Getting hitched is something many couples aspire to do, but the road there isn’t always straightforward. OWN’s Put A Ring On It reminds us of how complex the journey to marriage can be and the challenges we can sometimes face along the way.
The show, preparing for its third season, is a nine-week social experiment that focuses on three couples forced to decide whether it’s time to get married or end their relationship. Relationship coach Dr. Nicole LaBeach is there to help them figure out if their current relationship will give them the happily ever after they’re seeking. One of the plot twists of the show is to help them decide, the couples date other people to see if the grass is truly greener on the other side or if theirs just needs watering.
Dr. LaBeach talked with us about how to go about sharing your timeline to marriage early on, when to walk away from a relationship, and what a happily ever after truly looks like.
ESSENCE: What made you want to be a part of Put a Ring on It?
Dr. Nicole LaBeach: Put a Ring on It is produced by Lighthearted Entertainment, Will Packer Productions, and it’s on the Oprah Winfrey Network. I don’t think you can get a more responsible trio to bring about a couples’ conversation that matters in our community. So when I was given insight into what was happening, the conversation that we were going to create, and the responsible players, it was a no-brainer for me.
Put a Ring on It is the first show that I’ve ever seen on television that looks at real couples having a real experience that is not scripted in the African-American community. It speaks to the truth of what we experience and has a coach who has the opportunity to watch them work through their struggles in an open format.
What are some signs that you should walk away from a long-term relationship?
Your values are not aligned. You feel it in your gut, but you want your gut to be wrong. Your communication is full of defensiveness. As the research would say, some great predictors of your relationship not making it are defensiveness, stonewalling, contempt, or criticism, and you’re not aligned on what this is and where it’s going.
Why do you think people are so adamant on putting a time limit on how long you should date before getting married and what are your thoughts on that?

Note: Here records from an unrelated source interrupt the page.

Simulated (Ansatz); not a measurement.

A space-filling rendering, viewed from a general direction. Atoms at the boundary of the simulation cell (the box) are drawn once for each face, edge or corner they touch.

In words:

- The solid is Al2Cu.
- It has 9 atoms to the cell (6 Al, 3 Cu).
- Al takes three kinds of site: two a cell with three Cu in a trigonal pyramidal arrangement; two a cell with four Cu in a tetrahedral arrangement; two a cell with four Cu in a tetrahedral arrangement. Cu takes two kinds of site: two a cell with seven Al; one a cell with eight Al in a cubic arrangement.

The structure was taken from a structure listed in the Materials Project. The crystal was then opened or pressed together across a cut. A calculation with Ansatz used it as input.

What a lot of people will do is just remain hopeful that the other person knows what they desire and what’s meaningful to them. And that’s when you get into trouble. So you want to make sure that if your desire is to be in a marriage within a certain amount of time, the other person understands where you are leading your life so that they can say, “Well, I just got divorced and I’m meeting you at a very interesting time, but I don’t see myself being ready to be in that kind of commitment because I’m still trying to heal and figure out what didn’t go the way that I thought it would in my last commitment.” So we have to be able to listen to each other so that it’s not just what’s in our mind and what our goal is that is dictating this experience.
And the other side that I say to people, if you have a timeline, you need to be authentic from the door because the timeline starts when the other person meets you and people are often like, wait a minute, “Dr. Nicole, what do you mean?” Well, if you’ve been dating, your persona has been dating this person for two years, and now you’re like, yeah, I want to get married. It’s been two years, but they haven’t met you yet. You really haven’t started the clock. They’ve been dating your persona. Everything’s perfect. Everything’s in place. They don’t know your vulnerability. They don’t know what really matters to you. Well, you haven’t had two years of a connected, authentic experience. You’ve had two years of a performance. The other person has to meet you and you have to meet them so that whatever you’re moving towards, you’re moving towards as two authentic people who have shared their truth and are willing to have the other person see you and be connected to you.
So when they choose, they’re truly choosing you and you’re truly, truly choosing them.
People usually have this idea of happily ever after that may be based on sitcoms or fairytales. What would you say happily ever after looks like?
So most things in our lives that are successful, take work. Relationships are no different. Most things in our lives that are successful take resources and tools. So the happily ever after is not a wedding. That is an event. And that’s where I think we get a little mixed up. Everybody comes to the wedding and everybody’s super excited. And what we’ve invested in is the wedding versus investing in the marriage.
It’s really based on now we’ve got something that at times feels intangible. But when we see the work, we see that this intangible is based on the evidence of what we’ve put into it–to learn how to communicate, how to release ourselves from the ghost of our past and our family of origin, how to be mindful of how to support one another and elevate together, to listen, to understand, to be passionate and connected, all of that stuff, especially in our community.
What are three pillars that should be in place within a relationship that hopes to transition to a marriage?
Effective communication, trust, and vulnerability–those are key because you want to build on a firm foundation.
What can viewers look forward to in season three?
Three is going to be yummy. It’s new gems, it’s new thought-provoking conversation for friendships and for couples and for married couples. And it’s just going to be fun. So what you can look forward to is you are going to be able to point at the screen and say “No way!” But you’re also going to be able to talk to each other and say, “Is that us?”
So, it’s more connection and it’s more trust [from] our audience to do what we do and be authentic about relationships and how to make them grow in the best direction. I think they’re really gonna appreciate the work that we’ve done.
Season 3 of Put a Ring on It premieres Friday, March 25 at 9 PM EST/8 PM CST, and is also available on the OWN app and discovery+.